Paul Halmos

Paul Halmos

born: Mar 3, 1916 in Budapest, Hungary

Won awards for mathematical exposition and teaching. Wrote several classic textbooks and dozens of research papers in probability, algebraic logic and functional analysis. Edited several journals and textbook series. Held university positions at Illinois, Syracuse, Chicago, Michigan, Hawaii, Santa Barbara, Indiana and Santa Clara, as well as visiting appointments at the Institute for Advanced Study at Princeton, Montevideo, Miami, Harvard, Tulane, Washington, Berkeley, Edinburgh and Perth. Guggenheim Fellow.

Paul Halmos lived in bustling, culturally rich Budapest until he was a teenager. In 1924 his father, a widower and successful physician, anticipated the political storm to come in Europe, and emigrated to America. While he was establishing a new practice in Chicago, he remarried and brought Paul’s two older brothers to the United States. As soon as he became a naturalized citizen, he sent for thirteen-year-old Paul. “In view of my father’s citizenship I became an instant American. I don’t feel Hungarian. By culture, education, world view, and everything else I can think of — I feel American. I speak English with an accent, but I speak it infinitely better than I speak Hungarian. In every respect, except accent, I am an American.”

Due to some confusion about the Hungarian school system, Halmos was mistakenly placed in the 11th grade instead of the eighth. Language was “a hell of a problem” for a while, but in six months or so “I spoke rapid, incorrect, ungrammatical, colloquial English.” At the age of 15 Halmos graduated from high school and enrolled at the University of Illinois. “I was tall for my age and cocky. I pretended to be older and got along fine.” Halmos was definitely not a prodigy. He was good at balancing equations and differentiating things, but “I was a routine calculus student — I got B’s. I didn’t understand about limits. I just wanted to take courses and see what happened.” Yet, he finished a bachelor’s degree in three years. “I was too unimaginative to stop school, so I went to graduate school.” As a graduate student he flunked the master’s exam in philosophy. “But nothing would stop me. I continued taking courses [in mathematics],” even though, at the time, “I thought a lot of it was fussing about silly hair-splitting.” Then one afternoon “I remember standing at the blackboard in Room 213 of the mathematics building talking with [a classmate] and suddenly I understood what limits were. All that stuff became clear. That afternoon I became a mathematician.”

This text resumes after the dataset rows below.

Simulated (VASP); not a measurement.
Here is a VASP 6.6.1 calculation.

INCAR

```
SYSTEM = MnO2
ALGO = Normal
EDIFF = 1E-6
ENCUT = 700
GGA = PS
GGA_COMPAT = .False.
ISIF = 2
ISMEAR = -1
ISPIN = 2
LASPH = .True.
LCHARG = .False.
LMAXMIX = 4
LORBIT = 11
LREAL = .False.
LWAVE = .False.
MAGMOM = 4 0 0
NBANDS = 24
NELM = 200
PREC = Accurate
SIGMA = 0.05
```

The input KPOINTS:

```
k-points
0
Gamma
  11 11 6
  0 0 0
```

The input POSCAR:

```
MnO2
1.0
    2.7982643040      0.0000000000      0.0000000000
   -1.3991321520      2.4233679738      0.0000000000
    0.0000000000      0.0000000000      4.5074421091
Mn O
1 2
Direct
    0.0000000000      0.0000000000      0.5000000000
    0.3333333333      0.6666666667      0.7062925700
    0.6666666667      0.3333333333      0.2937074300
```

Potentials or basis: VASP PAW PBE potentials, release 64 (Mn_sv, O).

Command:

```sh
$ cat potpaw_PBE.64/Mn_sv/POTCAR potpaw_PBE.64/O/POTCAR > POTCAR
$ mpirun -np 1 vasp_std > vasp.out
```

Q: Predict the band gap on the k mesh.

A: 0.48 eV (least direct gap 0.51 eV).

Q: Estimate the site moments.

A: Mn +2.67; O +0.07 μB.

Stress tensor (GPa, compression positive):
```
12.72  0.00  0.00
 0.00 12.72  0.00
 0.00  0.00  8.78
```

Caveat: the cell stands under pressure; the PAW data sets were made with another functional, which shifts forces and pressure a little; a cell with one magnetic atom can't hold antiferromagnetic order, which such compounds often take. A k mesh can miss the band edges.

Halmos finished his Ph.D. in 1938, typed 120 letters of application, and got two answers: both NO. “The U of I took pity on me and kept me on as an instructor.” In the middle of that year a friend who was a year behind Halmos received a fellowship at the Institute for Advanced Study. “That made me mad. I wanted to go, too! So I resigned my teaching job, borrowed $1000 from my father, [wrangled] an unsupported membership (= a seat in the library) at the Institute, and moved to Princeton.” In his second year there, Halmos became John von Neumann’s assistant. His job was to attend lectures, take notes and sometimes type them up and have them duplicated. In 1942 Halmos produced a monograph, Finite-Dimensional Vector Spaces, which was “based on [some of] von Neumann’s lectures and completely inspired by him. That’s what got me started writing books.”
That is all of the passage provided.